This is the fourth post in a five part series on Ofsted. You can read the previous post here and the next post here.
We have today published a new academic paper investigating how Ofsted inspection outcomes vary across inspectors with different characteristics. This has been supported by the Nuffield Foundation and uses data we have pulled together on approximately 30,000 school inspections conducted between September 2011 and August 2019.
You can read a full version of our academic working paper along with our responses to some FAQs about the research.
This fourth blog in the series provides an illustrative example of how inspection outcomes differ across two lead inspectors with very different characteristics.
Why are you looking at this?
In our previous blogs we have considered each characteristic of the lead inspector (or inspection team) in isolation.
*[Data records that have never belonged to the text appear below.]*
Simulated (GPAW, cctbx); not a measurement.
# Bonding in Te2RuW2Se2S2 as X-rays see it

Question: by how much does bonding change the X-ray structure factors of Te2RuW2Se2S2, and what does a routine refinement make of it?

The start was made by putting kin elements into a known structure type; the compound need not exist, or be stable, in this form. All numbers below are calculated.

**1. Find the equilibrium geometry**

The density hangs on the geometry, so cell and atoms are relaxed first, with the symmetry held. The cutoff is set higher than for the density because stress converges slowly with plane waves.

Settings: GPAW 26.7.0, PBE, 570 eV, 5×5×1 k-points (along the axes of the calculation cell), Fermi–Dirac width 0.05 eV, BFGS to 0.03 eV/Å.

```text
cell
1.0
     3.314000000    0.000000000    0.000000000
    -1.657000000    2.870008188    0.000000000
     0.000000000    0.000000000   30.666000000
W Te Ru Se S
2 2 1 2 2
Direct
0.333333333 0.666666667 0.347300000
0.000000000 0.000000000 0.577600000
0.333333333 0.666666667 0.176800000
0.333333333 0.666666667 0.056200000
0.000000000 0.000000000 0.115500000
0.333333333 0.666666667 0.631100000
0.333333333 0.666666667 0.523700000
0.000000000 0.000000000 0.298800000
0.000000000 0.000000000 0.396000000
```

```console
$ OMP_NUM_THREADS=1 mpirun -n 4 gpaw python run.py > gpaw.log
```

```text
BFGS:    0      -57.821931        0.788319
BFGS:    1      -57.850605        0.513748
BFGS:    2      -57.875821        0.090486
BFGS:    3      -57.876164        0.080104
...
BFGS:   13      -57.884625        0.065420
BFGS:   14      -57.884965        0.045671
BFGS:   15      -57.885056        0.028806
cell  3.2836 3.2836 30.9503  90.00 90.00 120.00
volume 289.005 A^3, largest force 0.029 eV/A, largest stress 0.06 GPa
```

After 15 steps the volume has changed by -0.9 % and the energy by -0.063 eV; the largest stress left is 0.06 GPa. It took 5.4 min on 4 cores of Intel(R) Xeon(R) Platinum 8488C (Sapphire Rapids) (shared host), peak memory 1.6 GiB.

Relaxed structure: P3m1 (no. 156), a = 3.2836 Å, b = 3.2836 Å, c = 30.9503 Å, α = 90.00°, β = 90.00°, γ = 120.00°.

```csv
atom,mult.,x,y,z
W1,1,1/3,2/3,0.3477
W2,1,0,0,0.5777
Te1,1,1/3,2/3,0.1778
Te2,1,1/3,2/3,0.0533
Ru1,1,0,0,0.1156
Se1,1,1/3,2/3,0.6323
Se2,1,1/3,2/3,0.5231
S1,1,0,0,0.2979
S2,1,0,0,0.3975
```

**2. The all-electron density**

Yet, in reality, lead inspectors differ in terms of multiple characteristics. For instance, one school may be inspected by an inexperienced female HMI working as part of a team. In contrast, another may be inspected by an experienced, male OI who is working alone.
How, then, does the combination of different characteristics of lead inspectors and the size of their team correlate with inspection outcomes?
Let’s take a look…
What do we find when looking at multiple characteristics jointly?
Table 1 provides the answer for primary schools, where we estimate the distribution of Overall Effectiveness judgements awarded by two different hypothetical inspectors. These estimates control – as far as possible – for background differences in the types of schools they are deployed to inspect. Note that, given the results presented in our previous blogs, we focus on primary schools because this seems to be where the biggest differences are.
As can be seen, a fairly substantial difference emerges.
Inspector A – a female HMI working with one other inspector – has a 49% chance of awarding a primary school an Inadequate or Requires Improvement grade.
This is notably higher than for inspector B – a male OI working alone– where the chance of an Inadequate or Requires Improvement grade being awarded is only 32%
The difference in outcomes between these two hypothetical inspectors is most notable at the Inadequate grade (13% for inspector A versus 3% for inspector B).
We also find a similar difference between these hypothetical inspectors in the outcomes from Ofsted’s short inspections (see blog 5 for further information about these).
The same caveats apply, however, as we discussed in our second blog. Our analysis has only been able to control for a limited set of background factors, and Ofsted might deploy our two hypothetical inspectors to different inspection tasks. For instance, they might be more likely to assign larger teams, led by a female HMI to primary schools where there are safeguarding concerns (which we are unable to control for). This could – at least partially – explain some of the difference we observe in Table 1, including the large difference observed for Inadequate judgements.
It should be noted that the results presented in Table 1 represent quite an extreme example. We are comparing two hypothetical inspectors at either end of the distribution (the most “lenient” and the “harshest”). Table 2 therefore also presents an alternative view of the results, illustrating the probability of a primary school receiving an Inadequate or Requires Improvement judgements across eight different hypothetical inspectors.
And, as our previous blogs have shown, some characteristics of lead inspectors and their teams are more strongly associated with inspection outcomes than others. For the two hypothetical inspectors considered in Table 1, the HMI versus OI distinction will be responsible for a fair chunk of the difference observed.
Yet, in reality, schools will indeed receive inspections led by very different inspectors. Not only in terms of the characteristics we can observe in Tables 1 and 2, but also many other potentially important unobservable characteristics as well (e.g. personality types, experiences of leading challenging schools).
We hence hope that the results presented in Table 1 are at least a useful thought experiment for readers, in terms of how much inspection outcomes may differ in the extreme across rather different lead inspectors.